The trade between the two civilizational partners is set to receive a boost with the review of the 2009 ASEAN-India Trade in Goods Agreement. The negotiations, which are expected to conclude by 2025, would go a long way in fostering mutually beneficial diversified trade by incorporating changes in Rules of Origin and trade remedies.

Similarly, New Delhi’s stakes in Southeast Asia could also be enhanced given its connectivity plans. In 2019, seizing on their mutual interest in exploring the utility of the Eastern Maritime Corridor, India and Russia signed a Memorandum of Intent on the Development of Maritime Communications between the Ports of Chennai and Vladivostok. The potential connectivity corridor would connect Chennai with Vladivostok through the South China Sea. With the route being highly cost-efficient, while also giving access to India to the mineral-rich Arctic, New Delhi remains interested in the project.

Based on its commercial stakes, which are likely to increase in the future, it is clear that India has legitimate interests in ensuring the security of shipping lanes and freedom of navigation in the South China Sea.

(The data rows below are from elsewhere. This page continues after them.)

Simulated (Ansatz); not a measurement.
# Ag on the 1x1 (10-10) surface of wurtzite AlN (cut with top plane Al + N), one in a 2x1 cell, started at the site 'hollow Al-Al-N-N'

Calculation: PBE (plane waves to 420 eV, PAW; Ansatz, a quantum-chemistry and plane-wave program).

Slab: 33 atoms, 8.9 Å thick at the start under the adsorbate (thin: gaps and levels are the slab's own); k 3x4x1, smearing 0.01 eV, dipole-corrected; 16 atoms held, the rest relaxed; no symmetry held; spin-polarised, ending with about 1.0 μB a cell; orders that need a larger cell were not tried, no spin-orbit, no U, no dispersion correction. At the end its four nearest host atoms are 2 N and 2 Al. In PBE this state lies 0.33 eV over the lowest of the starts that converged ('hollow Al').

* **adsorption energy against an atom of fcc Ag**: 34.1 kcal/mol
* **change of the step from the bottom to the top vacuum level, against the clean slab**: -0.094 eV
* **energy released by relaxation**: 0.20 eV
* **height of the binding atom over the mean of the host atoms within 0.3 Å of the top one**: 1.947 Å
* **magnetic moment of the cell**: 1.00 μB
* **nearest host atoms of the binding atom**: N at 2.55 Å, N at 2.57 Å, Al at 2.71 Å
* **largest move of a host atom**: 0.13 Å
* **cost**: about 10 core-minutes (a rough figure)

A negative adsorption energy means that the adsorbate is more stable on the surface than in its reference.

Meanwhile, India’s strategic interests in the region, as exemplified by its Act East Policy (AEP) and Indo-Pacific Vision, have also nudged forward its security-oriented engagement in the region.

The AEP’s objective of improved connectivity and commerce requires a South China Sea free of traditional and non-traditional security challenges. As a result, India has adopted a security-oriented approach to create an enabling environment for regional stability and prosperity.

The AEP lies at the heart of India’s Indo-Pacific Vision, which recognizes ASEAN as a link, connecting the Indian Ocean to the Pacific. India’s vision emphasizes the centrality and unity of ASEAN, which will remain pivotal to the former’s approach for seeking peace and security in the region. With the shared objectives of ensuring peace and security and adherence to the rule of the law, a multipolar world remains in the interest of both partners.

Even as India attempts to enhance its strategic profile to contribute to the equilibrium across the Indo-Pacific, the power balance is slumping in India’s backyard, the Indian Ocean region (IOR). China, which has altered the status quo in the South China Sea with its predominant military presence and infrastructure in the region, has also rapidly furthered its strategic engagement with the IOR littorals.

Beijing’s grand Belt and Road Initiative (BRI), which entails unparalleled investments and big-ticket infrastructure projects, including in the IOR, seems to have swayed some of India’s neighbors. Its growing economic footprint in the region has facilitated the presence of China’s People’s Liberation Army Navy (PLAN).

Since 2010, an annual average of eight to ten vessels and submarines affiliated with the PLAN and Beijing’s Ministry of Natural Resources have been known to operate in the IOR. Besides operating its civilian “research vessels” – which were earlier owned by the PLAN and are suspected by India to be used for improving subsurface knowledge and warfare capabilities – China’s fishing vessels have been caught within India’s territorial waters.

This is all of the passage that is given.